After losing in federal court more than a year ago to a retired union steward, the Portland City Council wants a legal rematch over its right to exclude disruptive audience members from meetings.
It's likely to get one, with the ACLU threatening a lawsuit. But the city will have better odds this time around, some legal experts say.
On Wednesday, the City Council is expected to consider a draft policy in response to more than a year of repeated disruptions of city meetings by a concerted group of audience members who heckle, jeer, shout at other testifiers and officials, and express political views on homelessness and police.
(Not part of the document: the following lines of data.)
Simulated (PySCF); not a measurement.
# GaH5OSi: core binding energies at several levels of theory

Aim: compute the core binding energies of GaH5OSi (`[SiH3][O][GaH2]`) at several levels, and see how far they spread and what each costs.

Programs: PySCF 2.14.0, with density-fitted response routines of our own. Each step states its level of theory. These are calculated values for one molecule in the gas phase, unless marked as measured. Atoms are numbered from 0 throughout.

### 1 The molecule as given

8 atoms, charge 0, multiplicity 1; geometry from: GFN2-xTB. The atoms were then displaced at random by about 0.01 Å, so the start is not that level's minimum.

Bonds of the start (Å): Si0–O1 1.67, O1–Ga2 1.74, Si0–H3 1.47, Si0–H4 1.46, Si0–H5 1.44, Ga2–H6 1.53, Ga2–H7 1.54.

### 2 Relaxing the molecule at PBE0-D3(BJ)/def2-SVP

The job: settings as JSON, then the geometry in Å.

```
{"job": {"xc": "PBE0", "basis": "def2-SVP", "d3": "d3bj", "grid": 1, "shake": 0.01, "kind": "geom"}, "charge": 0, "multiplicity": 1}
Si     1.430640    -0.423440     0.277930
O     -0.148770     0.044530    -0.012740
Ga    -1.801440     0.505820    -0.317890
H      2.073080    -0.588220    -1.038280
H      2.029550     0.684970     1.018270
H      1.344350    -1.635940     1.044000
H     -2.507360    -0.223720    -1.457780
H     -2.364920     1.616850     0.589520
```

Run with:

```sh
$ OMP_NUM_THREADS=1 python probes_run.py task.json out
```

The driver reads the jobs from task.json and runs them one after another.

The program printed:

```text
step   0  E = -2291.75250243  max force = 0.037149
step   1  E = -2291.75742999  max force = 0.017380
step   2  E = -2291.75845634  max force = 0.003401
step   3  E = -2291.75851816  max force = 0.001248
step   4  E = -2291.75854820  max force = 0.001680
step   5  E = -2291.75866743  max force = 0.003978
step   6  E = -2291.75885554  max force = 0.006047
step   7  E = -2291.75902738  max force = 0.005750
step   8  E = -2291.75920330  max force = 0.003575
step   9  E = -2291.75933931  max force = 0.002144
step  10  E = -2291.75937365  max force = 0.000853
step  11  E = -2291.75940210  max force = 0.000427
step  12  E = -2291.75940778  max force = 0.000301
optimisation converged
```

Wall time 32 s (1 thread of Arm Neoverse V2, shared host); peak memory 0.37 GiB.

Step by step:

The policy, if adopted, would echo other cities' rules in allowing officials to ban someone from future meetings for a limited period of time. But Portland's policy is under a microscope, with the ACLU of Oregon saying it goes too far.
"The city already has the authority to remove those who cause disruptions," ACLU legal director Mat dos Santos said recently.
But currently, the city can only eject an audience member for the remainder of the meeting, according to a ruling by federal Judge Michael Simon on Dec. 31, 2015. The ruling, in response to a lawsuit filed by activist Joe Walsh, found that banning someone from future meetings due to past disruptions would violate the First Amendment.
"Our democratic republic is not so fragile, and our First Amendment is not so weak," Simon wrote.
The limited nature of the exclusion powers under Simon's ruling, however, has caused some of the people disrupting meetings to openly scoff and mock city officials' threats to exclude them, since they can simply return and engage in similar behavior at the next meeting.
So the council is gearing up for a rematch, with a more specific policy. That's in keeping with a footnote of Simon's, saying that the city could craft a more carefully tailored approach.
Two legal experts say the city's new policy has a better shot than the last one.
While Simon is a well-respected judge and a recognized First Amendment expert, this specific issue appears to have never been addressed by a higher-level court such as the 9th U.S. Circuit Court of Appeals or the U.S. Supreme Court.
"This is just one judge, so a different judge might look at the case differently," said Jim Oleske, a professor who teaches constitutional law at Lewis & Clark Law School.
He said the city's new draft policy does appear to be more narrowly crafted, giving the city less discretion in who it ejects.
He said the recent months of frequent disruptions also could bolster the case that the city needs more tools than just ejecting people from that particular meeting.
The disruptions have taken place not just at council meetings, but at police review board meetings. At times they've prompted the city to consider efforts to bar the public from the meetings, and also have prompted discussion of beefed-up security measures that would make City Hall less accessible to the public.
Amy Watson, a consultant to the city, wrote in an op-ed in The Oregonian that the fact that several of the people disrupting meetings say they have a history of mental illness does not excuse the planned disruptions or verbal abuse.
"This small group of mean-spirited individuals cannot be allowed to dominate meetings and drown out other community members," she wrote.
That said, the fact that the city hasn't taken a harder line against the disruptions could now undermine its legal chances. Simon argued that the city should try lesser alternatives before depriving people of their free speech right to testify on city matters, Oleske noted. So it could work against the city that Mayor Ted Wheeler and his predecessor, Charlie Hales, have tolerated many disruptions without ejecting people, but now say they need a new policy.
The fact that this is an untested issue "makes it all the more difficult to predict how a case might come out," Oleske said.
Norman Williams, an associate dean and constitutional law professor at Willamette University College of Law, says the city has a good chance of winning, especially if the case reaches the 9th Circuit or U.S. Supreme Court.
Williams noted that the U.S. Supreme Court in 1970 ruled that a repeatedly disruptive defendant could be deprived of his Sixth Amendment right to attend his own trial. Arguably, Williams said, "You have a greater right to attend your own criminal trial by virtue of the Sixth Amendment then you do to attend a City Council proceeding by virtue of the First Amendment."
"I am a civil libertarian, so I am sympathetic to the ACLU's position here, which is you don't want to empower the council to start excluding people too willy-nilly," he added. "But what's important to my mind as a civil libertarian is the right of other citizens to go to the City Council meeting to try to make their voices heard. (They) are getting drowned out when this stuff happens. I don't see this as the protesters versus the city, I see this as the protesters versus other citizens whose voices get lost when the chaos erupts."